Striking storm photos displayed at Mukilteo restaurant

Published 6:03 pm Thursday, May 15, 2008

Photographer Ross Fotheringham remembered the day last fall when he held his finger down on the shutter, machine-gun mode, and prayed to the camera gods, “Please, please, I’ll never get a picture like this again.”

The gods smiled on him that day.

Fotheringham shot the second giant wave that crashed against the ferry Cathlamet in a dramatic set of photos that gave the hobby photographer a brief moment of national recognition as magazines from as far away as Washington, D.C. sought his images.

“I got very lucky that day,” Fotheringham said. “I’m always hoping to top the last splash.”
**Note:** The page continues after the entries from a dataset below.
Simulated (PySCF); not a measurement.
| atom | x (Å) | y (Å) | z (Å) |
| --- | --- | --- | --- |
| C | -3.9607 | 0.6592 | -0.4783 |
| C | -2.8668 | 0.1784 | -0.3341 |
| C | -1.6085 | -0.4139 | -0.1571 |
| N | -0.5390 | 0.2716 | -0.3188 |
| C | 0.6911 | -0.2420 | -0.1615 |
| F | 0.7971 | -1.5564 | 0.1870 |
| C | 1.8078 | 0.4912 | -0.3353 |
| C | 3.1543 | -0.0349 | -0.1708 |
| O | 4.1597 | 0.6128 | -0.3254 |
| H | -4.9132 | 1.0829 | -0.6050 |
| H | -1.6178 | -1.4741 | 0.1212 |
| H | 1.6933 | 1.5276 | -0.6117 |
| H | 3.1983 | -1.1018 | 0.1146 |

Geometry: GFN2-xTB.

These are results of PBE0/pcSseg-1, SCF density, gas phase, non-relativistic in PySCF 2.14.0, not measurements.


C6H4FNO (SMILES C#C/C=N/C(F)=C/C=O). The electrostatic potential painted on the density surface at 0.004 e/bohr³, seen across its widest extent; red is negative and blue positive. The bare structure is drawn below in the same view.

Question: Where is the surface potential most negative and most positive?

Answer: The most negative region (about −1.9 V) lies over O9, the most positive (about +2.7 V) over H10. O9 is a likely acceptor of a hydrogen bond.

On Tuesday, one of the most dramatic in Fotheringham’s series, depicting a rolling Cathlamet on the Mukilteo-to-Clinton passage, was unveiled at Ivar’s Mukilteo Landing restaurant. Ivar’s bought and enlarged four of Fotheringham’s storm images to hang in the restaurant.

Fotheringham and Capt. Torger Skolmen, who was at the helm of the Cathlamet during the storm, spoke at the unveiling about that day last October.

It was Oct. 18 when the wind hit with gusts of more than 50 miles per hour. Fotheringham, 33, of Mill Creek, had headed from his job to the Mukilteo Lighthouse Park where he planned to take storm pictures.

“It was a great show,” Fotheringham said. “I could see people on the boat … it was like a roller coaster ride.”

Skolmen remembered the 7- to 8-foot waves knocking the boat around like it was a cork. After 30 years on the ferry system, the captain said that though he was used to bad weather, the storm really tested his skills. There were no injuries.

Fotheringham said he takes pictures of what he loves: landscapes, railroads, weather and ferries.

“How great they are to do what it takes to get you home during a storm,” Fotheringham said. “So you can sleep in your own bed at night and see your families.”